Editor’s Note: This article previously appeared in a different format as part of The Atlantic’s Notes section, retired in 2021.

In a previous note, readers debated whether empathy was a necessary trait for political leaders. But how necessary is empathy to get through everyday life? One reader believes it’s essential:

Empathy is what allows us to navigate day by day. A human without empathy is a sociopath or a robot. The way empathy is discussed in the video is so flawed by mixing it with altruism, which is very different than empathy but is more closely aligned to the charity model discussed. And do not kid yourself: Altruism is a “what’s in it for me,” while empathy drives connections towards others.

Readers previously debated empathy versus altruism. But is the above reader right? Does not having empathy really make you a sociopath? To get at an answer, a reader flags a Psychology Today piece that details the difference between sociopathy and psychopathy:

Sociopaths tend to be nervous and easily agitated. They are volatile and prone to emotional outbursts, including fits of rage. They are likely to be uneducated and live on the fringes of society, unable to hold down a steady job or stay in one place for very long. It is difficult but not impossible for sociopaths to form attachments with others. Many sociopaths are able to form an attachment to a particular individual or group, although they have no regard for society in general or its rules. [...]

Psychopaths, on the other hand, are unable to form emotional attachments or feel real empathy with others, although they often have disarming or even charming personalities. Psychopaths are very manipulative and can easily gain people’s trust. They learn to mimic emotions, despite their inability to actually feel them, and will appear normal to unsuspecting people.
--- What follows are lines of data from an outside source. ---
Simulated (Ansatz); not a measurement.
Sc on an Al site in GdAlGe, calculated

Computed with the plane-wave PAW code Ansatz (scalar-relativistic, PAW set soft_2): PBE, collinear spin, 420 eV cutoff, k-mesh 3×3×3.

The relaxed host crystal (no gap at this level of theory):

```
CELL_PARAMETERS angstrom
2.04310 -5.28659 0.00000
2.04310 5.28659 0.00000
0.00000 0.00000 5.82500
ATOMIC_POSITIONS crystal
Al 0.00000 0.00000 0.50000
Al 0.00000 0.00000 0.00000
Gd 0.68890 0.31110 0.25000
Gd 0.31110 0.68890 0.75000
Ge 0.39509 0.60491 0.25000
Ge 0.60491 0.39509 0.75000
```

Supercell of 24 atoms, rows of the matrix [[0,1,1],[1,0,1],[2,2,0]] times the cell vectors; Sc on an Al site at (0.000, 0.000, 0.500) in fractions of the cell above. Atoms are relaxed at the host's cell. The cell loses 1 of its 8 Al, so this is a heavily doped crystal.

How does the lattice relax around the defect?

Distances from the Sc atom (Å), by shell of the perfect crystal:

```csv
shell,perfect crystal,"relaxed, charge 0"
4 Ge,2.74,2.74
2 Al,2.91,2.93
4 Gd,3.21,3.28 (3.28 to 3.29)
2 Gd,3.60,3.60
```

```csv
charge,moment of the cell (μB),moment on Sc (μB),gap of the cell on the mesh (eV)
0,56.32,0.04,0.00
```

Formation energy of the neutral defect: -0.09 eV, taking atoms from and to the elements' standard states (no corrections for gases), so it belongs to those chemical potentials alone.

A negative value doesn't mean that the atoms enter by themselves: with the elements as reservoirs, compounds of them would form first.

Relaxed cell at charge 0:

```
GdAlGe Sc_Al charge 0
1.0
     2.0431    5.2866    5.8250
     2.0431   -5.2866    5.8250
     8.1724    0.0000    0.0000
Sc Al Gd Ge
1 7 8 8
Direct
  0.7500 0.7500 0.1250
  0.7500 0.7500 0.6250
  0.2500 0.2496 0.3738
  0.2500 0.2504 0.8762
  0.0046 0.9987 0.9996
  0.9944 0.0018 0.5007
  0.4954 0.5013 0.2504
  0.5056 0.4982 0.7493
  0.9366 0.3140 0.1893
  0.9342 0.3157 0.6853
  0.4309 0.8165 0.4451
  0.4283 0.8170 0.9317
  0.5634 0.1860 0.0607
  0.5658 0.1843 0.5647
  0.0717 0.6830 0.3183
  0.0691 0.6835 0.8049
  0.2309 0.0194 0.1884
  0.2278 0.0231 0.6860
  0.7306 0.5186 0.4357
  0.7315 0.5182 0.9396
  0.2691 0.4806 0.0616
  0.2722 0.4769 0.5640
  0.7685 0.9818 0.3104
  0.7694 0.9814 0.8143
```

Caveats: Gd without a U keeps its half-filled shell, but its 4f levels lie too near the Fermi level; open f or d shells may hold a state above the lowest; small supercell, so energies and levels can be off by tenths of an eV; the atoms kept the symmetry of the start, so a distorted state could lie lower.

A 2013 study covered by the BBC suggests that psychopaths may actually be able to “switch” empathy on and off. But back to Bloom, he touched on this issue in a 2013 piece for The New Yorker:

A race of psychopaths might well be smart enough to invent the principles of solidarity and fairness. (Research suggests that criminal psychopaths are adept at making moral judgments.) The problem with those who are devoid of empathy is that, although they may recognize what’s right, they have no motivation to act upon it. Some spark of fellow-feeling is needed to convert intelligence into action.

But a spark may be all that’s needed. Putting aside the extremes of psychopathy, there is no evidence to suggest that the less empathetic are morally worse than the rest of us. Simon Baron-Cohen observes that some people with autism and Asperger’s syndrome, though typically empathy-deficient, are highly moral, owing to a strong desire to follow rules and insure that they are applied fairly.

Where empathy really does matter is in our personal relationships. Nobody wants to live like Thomas Gradgrind—Charles Dickens’s caricature utilitarian, who treats all interactions, including those with his children, in explicitly economic terms. Empathy is what makes us human; it’s what makes us both subjects and objects of moral concern. Empathy betrays us only when we take it as a moral guide.

Have something to add to the discussion? Say hello@theatlantic.com. Update from a reader, Johan Qin:

Really interesting video. My argument is that empathy is not bad, but can lead to bad long-term decisions (as Bloom argues) if not balanced out with reason and perspective.

My example is a mentally ill person. We should definitely have empathy for those who struggle and suffer. But having only empathy will not assist in helping that mentally ill person become better. Empathy must be balanced out with reason and perspective so we can make a decision about what to do. Empathy makes us care, but logic and compassion (like Bloom argues) results in real change.

Thus, while I think he makes an interesting argument, maybe Bloom should have used a different argument not as complicated and nuanced as the war on Iraq (although nonetheless, his argument on Iraq did make sense to me).

From reader Jim Elliott:

Through my work with people with autism (I was going to make the same point Bloom did about Simon Baron-Cohen’s research), I’ve come to the conclusion that empathy can be too much of a good thing. Some individuals with autism feel too much empathy but lack the wiring needed to turn it off. Sometimes, their sense of fairness is highly solipsistic, and sometimes they are the most generous defenders of others you’re likely to see. Other individuals with autism are, frankly, indistinguishable from sociopaths in their iteration. It is, as they say, a spectrum.

I have come to the belief that politics and corporatism reward high-functioning sociopathy (aka psychopathy). You need empathy to be able to connect to people, to sell yourself and your ideas. But in order to adequately administrate a large system, you need to be able to switch it off. You have to be able to embrace large-scale utilitarianism as required.